Despite the fact that Floyd Mayweather Jr. – undefeated in 41 fights now and a champion in five different weight classes – has beaten top level opposition his entire career, he still had his critics coming into Saturday’s fight against Shane Mosley, the number one welterweight in the world and one of boxing’s top five fighters in the eyes of virtually all pundits.

In weathering an early storm to come back and dominate Mosley in jaw-dropping fashion, Mayweather has resoundingly silenced even his most vehement critics.

Mosley was coming off arguably the best performance of his career – a one-sided thrashing of iron-chinned Antonio Margarito. If Shane had a more impressive win on his resume, it was edging Oscar De La Hoya the first time they fought in 2000. At the same time, Mosley was 38 years old when he stepped into the ring Saturday and breaking the longest layoff of his career at a year and five months.

After a tactical first round that could have gone either way, Mosley showed why he is still considered one of the fastest in the sport. He caught Mayweather with his left hand dangerously low, slamming home a monstrous right hand that turned the head of Floyd. Mayweather instinctively grabbed onto Mosley’s arm to buy recovery time.

Despite grinning profusely, there was no doubt that Floyd was stunned by the shot. With the crowd chanting, “Mosley,” Shane cracked Mayweather with another big right hand that buckled Floyd’s knees, one of them nearly touching down on the canvas. Mayweather wobbled backward on unsteady legs but was surprisingly still willing to trade punches with Shane. He looked weary but initiated enough clinches to get his feet back under him and somehow came back to drill Mosley with a right hand and a left hook. Floyd scored with another right before the bell, having survived the toughest two minutes of his entire career.
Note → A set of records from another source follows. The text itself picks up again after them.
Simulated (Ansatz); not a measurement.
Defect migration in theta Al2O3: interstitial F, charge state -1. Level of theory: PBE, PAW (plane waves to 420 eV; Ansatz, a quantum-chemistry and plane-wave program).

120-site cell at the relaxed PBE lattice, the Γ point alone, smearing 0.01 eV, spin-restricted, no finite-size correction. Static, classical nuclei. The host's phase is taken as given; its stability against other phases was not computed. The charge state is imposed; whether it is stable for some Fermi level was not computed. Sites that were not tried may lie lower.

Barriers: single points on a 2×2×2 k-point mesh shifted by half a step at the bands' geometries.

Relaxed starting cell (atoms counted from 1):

With trainer Roger Mayweather and corner man Leonard Ellerbe imploring Floyd to box, Mayweather came out for round three looking to make a statement. He did – in a big way – and ended up completely turning the fight around.

Mayweather marched out and hurled a pair of left hooks at Mosley. Referee Kenny Bayless warned Floyd to watch the use of his glove to set Shane up – something Mosley’s trainer Naazim Richardson told Bayless to watch out for in pre-fight instructions. Mosley said something to Floyd as well, and Mayweather gave a shrug and touched gloves with Shane after briefly talking back. Seconds later, Floyd knocked Shane’s head up with a perfect straight right hand. A left hook followed and knocked Mosley off balance.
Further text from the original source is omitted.